Fourier base - not as you know it!

Suppose that $N$ is foury. Then there exists a natural number $b\geq 5$ (otherwise $4$ is not a digit in base $b$ ) such that $N=44...4_b$ ( $k$ digits, all equal to $4$ ), i.e.: $N=\sum_{i=0}^{k-1} 4b^i=4\sum_{i=0}^{k-1} b^i=4\frac{b^k-1}{b-1}$ So, for $k=1$ we have $N=4$ . The next foury number will be for $b=5$ and $k=2$ , i.e. $N=4\cdot 6=24$ . So there are no foury numbers in between.

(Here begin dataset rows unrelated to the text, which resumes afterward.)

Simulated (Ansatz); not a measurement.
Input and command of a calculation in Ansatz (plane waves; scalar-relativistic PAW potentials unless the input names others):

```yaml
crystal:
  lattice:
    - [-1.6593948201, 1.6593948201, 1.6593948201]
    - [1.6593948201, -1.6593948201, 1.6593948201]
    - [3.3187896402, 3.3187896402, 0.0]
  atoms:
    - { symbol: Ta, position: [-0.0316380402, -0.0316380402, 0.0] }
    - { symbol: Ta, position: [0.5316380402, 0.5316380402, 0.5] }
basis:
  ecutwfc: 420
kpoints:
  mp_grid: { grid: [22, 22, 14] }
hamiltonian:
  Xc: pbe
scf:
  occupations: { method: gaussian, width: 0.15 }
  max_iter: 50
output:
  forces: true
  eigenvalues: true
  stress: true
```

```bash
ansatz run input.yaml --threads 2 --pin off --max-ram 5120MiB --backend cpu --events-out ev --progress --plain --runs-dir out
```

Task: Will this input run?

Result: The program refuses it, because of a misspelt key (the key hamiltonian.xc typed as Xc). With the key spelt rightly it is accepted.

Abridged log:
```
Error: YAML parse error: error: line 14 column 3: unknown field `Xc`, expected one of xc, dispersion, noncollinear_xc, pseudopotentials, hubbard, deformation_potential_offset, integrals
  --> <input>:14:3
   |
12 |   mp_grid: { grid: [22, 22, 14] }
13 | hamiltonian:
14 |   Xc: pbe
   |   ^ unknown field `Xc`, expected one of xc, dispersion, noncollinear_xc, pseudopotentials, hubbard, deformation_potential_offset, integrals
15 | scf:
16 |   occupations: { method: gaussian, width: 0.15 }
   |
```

Now let $n\geq 24$ such that $n\equiv 0\pmod 4$ . Then $n=4m$ for $m\geq 6$ . Let $b=m-1$ and $k=2$ . Then $4\frac{b^2-1}{b-1}=4(b+1)=4m=n$ , i.e. $n=44_b$ is foury.

So $N=24$ .

As to the second part, for any number $k\geq 9$ we have $k=14_{k-4}$ , so there are no unfoury numbers $>8$ . On the other hand, $8=10_8=11_7=12_6=13_5$ is unfoury, as for $b<5$ , $4$ is not a digit. Hence $M=8$ .

So the answer is $N.M=\boxed{24.8}$